In any case, the term "true" has very specific meaning and definition in math. The definition is given by the symbol '='. The meaning of 'true' in math is the same as the meaning of math itself. Truth, and the equal sign, are meta-concepts in math, as they refer to math itself.
In metalogic and metamathematics, equivalence (or identity) is cited to be a primitive by well-known types (e.g., Alfred Tarski, W.V.O. Quine, etc). If you need references I can provide them. The term 'true' is encased in truth functionals which determine the conditions by which something can be 'T' or 'F'.
Notice how the '=' sign embodies the notion of truth: to say "it is true that 2 + 2 = 4" is exactly equivalent to saying "2 + 2 = 4". "It is true that..." is redundant, as the concept of truth is already expressed by the '=' sign. That is why it makes no sense to question whether "it is true that 2 + 2 = 4", as it is exactly equivalent to asking "given that X is a true assertion, is it true that assertion X is true?".
In fuzzy math (an example of a multi-valued truth value mathematics), the '=' can be replaced by approximate memberships, however the term 'true' remains intact even with fuzzy equivalence, such as:
A~B, I believe, is equivalent as A=B in fuzzy mathematics, but A~B is not the same as A=B in classical math.
I think you are confusing the mathematical notion of truth, as expressed by the '=' sign, with the philosophical notion of truth, which concerns statements about reality. People tend to get confused by that; I suppose it's hard to understand that mathematics is not concerned with reality at all. People learn at a very young age that "you're not supposed to add apples and oranges", when in fact you're not even supposed to add apples and apples. The only thing you can add is numbers. By the time one is old enough to assimilate that, the notion that numbers refer to "things" is too deeply ingrained in one's consciousness.

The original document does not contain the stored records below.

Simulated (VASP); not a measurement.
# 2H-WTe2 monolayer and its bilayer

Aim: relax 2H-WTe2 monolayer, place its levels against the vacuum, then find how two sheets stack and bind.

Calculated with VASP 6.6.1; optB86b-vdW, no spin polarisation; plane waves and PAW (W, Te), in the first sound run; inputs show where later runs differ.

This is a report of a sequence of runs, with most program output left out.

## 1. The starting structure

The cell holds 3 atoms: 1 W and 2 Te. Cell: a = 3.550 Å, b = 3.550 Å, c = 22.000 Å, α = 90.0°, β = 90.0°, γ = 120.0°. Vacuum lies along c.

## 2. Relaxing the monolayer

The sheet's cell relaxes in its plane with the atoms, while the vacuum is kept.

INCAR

I don't think so. 'True' in classical mathematics is just a bucket called T, truth, true (whatever you want to call it). There are 2 buckets that results get tossed into. Mathematicians don't try and answer what each bucket is exactly, they just try and determine what conditions are needed in order to toss a result into one of the two buckets. If the conditions aren't specific enough, they go in a bucket called 'undetermined'. Philosophy of truth asks what do the buckets mean in terms of reality. Different issue altogether.